Dr Joanna Marczak                  

                                                             Contact details

Personal Social Services Research Unit (PSSRU)

London School of Economics and Political Science
Department of Social Policy
Houghton Street
London WC2A 2AE

Email: j.marczak@lse.ac.uk

Research Officer/Long-term Care Policy Network Coordinator

I started working for PSSRU in December 2013 and have collaborated on a number of project, including:

I have conducted interviews and focus groups with key informants in local authorities, analysed qualitative data and co-wrote research outputs. As a researcher and coordinator of European Network on long-term care  I liaise with European researchers, policy makers and associated organizations (WHO, OECD, Age Platform Europe, Eurocarers) to organize knowledge exchange activities, as well as collaborating on a number of research activities including systematic literature review on disability rates across European countries.

I am also a coordinator of the International Long-term Care Policy Network (ILPN) which promotes a global exchange of evidence and knowledge on long term care policy among researchers, policy-makers and other stakeholders. I organised knowledge-exchange activities including ILPN International Conferences and knowledge exchange workshops.  I co-run the ILPN website and conduct interviews with international long-term policy experts.

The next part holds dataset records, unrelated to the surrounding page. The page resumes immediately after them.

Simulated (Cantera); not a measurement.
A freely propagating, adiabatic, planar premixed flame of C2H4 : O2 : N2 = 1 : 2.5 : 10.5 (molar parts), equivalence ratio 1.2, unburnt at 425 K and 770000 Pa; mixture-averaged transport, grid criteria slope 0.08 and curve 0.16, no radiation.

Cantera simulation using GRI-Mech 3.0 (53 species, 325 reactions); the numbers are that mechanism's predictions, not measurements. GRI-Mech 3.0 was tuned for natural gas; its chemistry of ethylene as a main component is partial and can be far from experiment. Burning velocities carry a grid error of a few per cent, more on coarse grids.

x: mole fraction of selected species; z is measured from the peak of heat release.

2009-2013  PhD in Social Policy, London School of Economics
Thesis title: Comparative analysis of childbearing intentions of Polish parents in Poland and the UK – progression to the second child

2007-2008  MA in International Studies (distinction), The University of Leeds
Courses included: International Political Economy, Theoretical Approaches to International Relations, Research Methods and Gender and Development

1997-2001  BA in English, State Vocational Higher Education School in Poland
Courses included: English Literature, Methodology of Teaching, Applied Linguistics, Translations, Psychology


2015     NIHR School for Social Care Research (NIHR SSCR) Developing local evaluation frameworks for assessing prevention effects in social care (co-applicant)

2015     European Social Fund, European Commission, Network on quality and cost-effectiveness in long-term care and dependency prevention (co-applicant)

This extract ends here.